I’ve more or less managed to ignore Christmas until the last few weeks. I have done a little Christmas stitching, one an Allsorts project that Sally showed us over two sessions, based on a bauble from Inspirations. Circles of commercial felt were layered up into two domes (first session), and homework to stitch a design on to a circle of fabric ready for the second construction session.
I wanted to do my own design, and ended up picking a tiny sprig of ivy from the garden and doodling until I got small enough leaves to work in the 5.5cm inner circle, which I then traced first on to paper and then on to a piece of ivory silk with the light box. The holly leaves were more stylised.

I used the shiny green stranded thread (Anchor Marlitt) for the outline of the leaves and the stems on both the holly and the ivy. The veins on ivy are lighter than the leaves, so a single strand of silver was stitched at the session before starting the assembling.
Sally had brought a selection of velvet ribbon and braids to use to decorate over the join. I picked a slightly lighter green, which in fact hides a multitude of sins (and gathers), with a cord of the shiny thread to make a hanging loop going down the centre of the velvet ribbon and a tassle for the bottom. The extra strands had some tiny red beads knotted into the tassle.

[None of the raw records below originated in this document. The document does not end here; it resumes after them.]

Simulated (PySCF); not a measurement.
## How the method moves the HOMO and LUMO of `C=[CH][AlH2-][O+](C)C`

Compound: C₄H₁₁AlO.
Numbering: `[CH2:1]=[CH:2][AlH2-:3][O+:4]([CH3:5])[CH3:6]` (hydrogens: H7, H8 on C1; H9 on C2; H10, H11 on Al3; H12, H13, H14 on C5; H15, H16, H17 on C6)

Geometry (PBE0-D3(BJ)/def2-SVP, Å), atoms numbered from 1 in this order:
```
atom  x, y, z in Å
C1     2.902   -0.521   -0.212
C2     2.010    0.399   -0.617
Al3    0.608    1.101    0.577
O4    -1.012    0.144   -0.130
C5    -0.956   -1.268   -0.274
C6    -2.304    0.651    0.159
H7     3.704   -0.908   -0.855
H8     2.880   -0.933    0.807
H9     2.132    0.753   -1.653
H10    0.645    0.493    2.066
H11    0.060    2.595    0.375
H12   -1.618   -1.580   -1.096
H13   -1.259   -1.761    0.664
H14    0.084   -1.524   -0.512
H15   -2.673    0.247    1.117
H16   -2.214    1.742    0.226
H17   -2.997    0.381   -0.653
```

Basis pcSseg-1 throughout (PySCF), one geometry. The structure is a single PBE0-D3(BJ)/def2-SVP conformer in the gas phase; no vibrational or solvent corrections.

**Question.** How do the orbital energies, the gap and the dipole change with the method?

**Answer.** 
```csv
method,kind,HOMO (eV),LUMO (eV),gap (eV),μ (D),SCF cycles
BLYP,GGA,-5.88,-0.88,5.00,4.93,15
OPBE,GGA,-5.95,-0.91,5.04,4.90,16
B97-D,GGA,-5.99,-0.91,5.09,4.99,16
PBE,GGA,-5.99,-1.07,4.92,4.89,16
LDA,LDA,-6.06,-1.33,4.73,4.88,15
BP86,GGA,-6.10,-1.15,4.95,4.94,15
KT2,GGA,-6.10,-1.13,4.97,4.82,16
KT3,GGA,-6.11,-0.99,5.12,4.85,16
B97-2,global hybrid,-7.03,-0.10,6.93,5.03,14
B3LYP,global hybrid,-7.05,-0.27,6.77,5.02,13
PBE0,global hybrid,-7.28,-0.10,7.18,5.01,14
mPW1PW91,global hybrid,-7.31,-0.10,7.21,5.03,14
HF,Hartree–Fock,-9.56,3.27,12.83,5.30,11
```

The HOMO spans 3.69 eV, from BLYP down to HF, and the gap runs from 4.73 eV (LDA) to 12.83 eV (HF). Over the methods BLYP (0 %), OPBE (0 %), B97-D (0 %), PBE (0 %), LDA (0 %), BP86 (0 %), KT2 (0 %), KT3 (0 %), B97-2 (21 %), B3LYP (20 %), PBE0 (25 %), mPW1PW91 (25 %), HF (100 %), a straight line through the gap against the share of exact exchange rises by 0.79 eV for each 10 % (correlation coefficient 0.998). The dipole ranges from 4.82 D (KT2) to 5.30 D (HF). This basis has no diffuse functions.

I just need to add some red beads to the holly (where that bobbly bit of thread is), but I ran out of time at Lorna’s stitching group today. I hung it on the tree when I got home, right at the centre front, so it will prod me every time I sit down until I get it done. At the moment it stands out, as the only other bauble is the one from the swap that we do at the Christmas session of Lorna’s group.

I put the tree up and the lights on last night before I ran out of steam, but I also wanted to check that it will work in daylight on the table rather than the floor, before I put the decorations on.
At the November session, Lorna brings an idea / technique and / or materials for us all to make a decoration for our little tree at the December meeting. They each have a number attached, and we draw out a ticket to take somebody else’s home for our own tree. This year it was a polystrene ball with instructions of marking into segments, cutting into it and pushing fabric into the cut. I decided to do eight segments rather than the four on Lorna’s example.
This was not a good move, as the fabric didn’t want to stay in the groove on the second one, so I did a quarter section, 2 more eighths and another quarter. It still wasn’t looking very good, so I made a cord to go down each segment, a loop and a tassly bottom, and added a few beads. The cord did a very good job of keeping the fabric in place.

I wasn’t the only one to struggle with the technique; a few did something else entirely, but the tree looked very pretty.

I was the first one to draw a ticket and got my own! Laura very kindly offered to swap with me, so now I have Jean’s…..

….. which is on the tree, waiting for companionship.